CCRMA to restructure SH 550 financing amid missed revenue forecasts

Port Isabel-South Padre Press

The Cameron County Regional Mobile Authority (CCRMA) came before the Cameron County Commissioners Court Tuesday to request an amendment to the trust agreement for State Highway 550 after revenues from the toll road fell short of projections by as much as 40 percent.

CCRMA Chief Financial Officer Adrian Rincones explained at length the current status of the Rio Grande Valley’s first fully-electronic toll road and what the CCRMA was proposing. The construction of SH 550 has been divided into stages, he said, with the first two — the FM 1847 bridge over Parades Line Road, and the Port Spur segment connecting Old Alice Road to Highway 48 — accounting for some $46 million worth of work. At issue currently, however, is the third phase — the Direct Connector segment — and its $50 million price tag.

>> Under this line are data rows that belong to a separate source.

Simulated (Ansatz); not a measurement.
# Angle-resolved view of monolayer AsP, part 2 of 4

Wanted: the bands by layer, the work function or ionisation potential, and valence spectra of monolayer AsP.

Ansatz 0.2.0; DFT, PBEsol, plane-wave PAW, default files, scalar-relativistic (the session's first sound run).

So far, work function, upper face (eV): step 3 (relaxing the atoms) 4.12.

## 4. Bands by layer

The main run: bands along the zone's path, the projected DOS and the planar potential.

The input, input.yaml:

Originally, the CCRMA planned to fund that section of the highway via a $30 million ‘pass-through’ grant from TxDOT, paid out over time, while toll revenues generated by the road would fund the remaining debt and operations and maintenance (O&M) costs, Rincones explained.

The CCRMA also wished to take advantage of the County’s favorable credit rating to issue bonds to cover the gap after the state grant was applied to the project. In exchange, the CCRMA agreed to pay an annual County Administrative Fee (CAF) back to the County. The County agreed to the partnership and issued bonds to the tune of $40 million in 2012; however, as Rincones explained, three issues have hampered that plan.